Blue flowers are useful for accenting other colours in the garden, and I always try to have some in bloom from summer through fall. You don’t need many, just a few will do the trick if placed strategically. I find the easiest way to do this is with long-blooming blue salvias.
This year I have one returning clump of perennial salvia ‘Caradonna’ (Salvia nemerosa ‘Caradonna’, Zone 4), with straight, 18-inch (45-cm) spikes of violet-blue flowers on almost black stems. Each little flower has a wispy pink calyx, giving the stems an almost glowing appearance. It pairs well with the new vividly coloured Echinacea cultivars, and I have it next to a PowWow Wild Berry coneflower (Echinacea purpurea PowWow Wild Berry, Zone 4) I planted this spring.
‘Caradonna’ blooms from June through October if deadheaded and fertilized. The key to getting it to rebloom is to snip off the flower spikes when they’re almost — but not quite — finished. If there are a few small florets still blooming, that’s the time to snip the spike just below the flowers, leaving the foliage on the plant. Then fertilize, and watch for new growth.

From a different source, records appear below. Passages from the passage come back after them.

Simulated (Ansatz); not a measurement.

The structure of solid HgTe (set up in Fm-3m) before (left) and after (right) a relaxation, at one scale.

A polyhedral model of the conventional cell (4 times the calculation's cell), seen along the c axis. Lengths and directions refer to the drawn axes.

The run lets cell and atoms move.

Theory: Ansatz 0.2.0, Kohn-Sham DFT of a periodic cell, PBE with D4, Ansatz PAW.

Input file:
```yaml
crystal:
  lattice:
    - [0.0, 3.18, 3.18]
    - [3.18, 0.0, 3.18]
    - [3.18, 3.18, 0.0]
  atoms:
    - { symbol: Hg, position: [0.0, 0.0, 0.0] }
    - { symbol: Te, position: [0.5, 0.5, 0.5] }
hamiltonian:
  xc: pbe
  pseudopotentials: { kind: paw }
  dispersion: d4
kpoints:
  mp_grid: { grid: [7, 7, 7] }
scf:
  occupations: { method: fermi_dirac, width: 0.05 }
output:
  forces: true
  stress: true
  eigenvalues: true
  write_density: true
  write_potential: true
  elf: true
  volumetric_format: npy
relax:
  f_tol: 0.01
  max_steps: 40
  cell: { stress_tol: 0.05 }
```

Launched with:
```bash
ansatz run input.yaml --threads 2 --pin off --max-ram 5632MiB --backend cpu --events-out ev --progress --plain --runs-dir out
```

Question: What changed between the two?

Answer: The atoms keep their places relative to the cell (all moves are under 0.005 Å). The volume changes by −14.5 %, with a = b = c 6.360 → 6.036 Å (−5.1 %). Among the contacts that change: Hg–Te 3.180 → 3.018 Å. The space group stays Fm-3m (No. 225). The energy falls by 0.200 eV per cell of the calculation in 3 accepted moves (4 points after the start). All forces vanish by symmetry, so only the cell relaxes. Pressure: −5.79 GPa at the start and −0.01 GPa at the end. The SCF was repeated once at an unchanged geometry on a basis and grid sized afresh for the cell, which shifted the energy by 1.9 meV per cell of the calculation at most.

Long-blooming Mystic Spires Blue salvia (Salvia ‘Balsalmisp’) is a good, strong blue. It’s perennial in warm climates, but used as an annual in the north, and makes a vigorous clump about 12 inches (30 cm) wide, with 18-inch (45-cm) flower spikes. The flower petals have a soft quality, and many additional spikes surround a dominant central flower stalk. Mine is next to pink perennial geraniums, the low-growing ‘Max Frei’ (Geranium sanguineum ‘Max Frei’, Zone 4); it would also be a lovely companion for roses.
Part of the haul from this spring’s plant buying trip was annual salvia ‘Evolution’ (Salvia farinacea ‘Evolution’), a compact mealy cup salvia with spikes of rich blue flowers that looks like a scaled-down version of salvia ‘Victoria’ (S. f. ‘Victoria’). It’s 12 inches (30 cm) wide and 18 inches (45 cm) tall, and can be used as a bedding plant or in containers. I have mine in a container with dwarf yellow snapdragons, scarlet calibrachoa and chartreuse Helichrysum petiolare ‘Lemon Licorice’. Just a little spot of blue everywhere you look makes the garden brighter.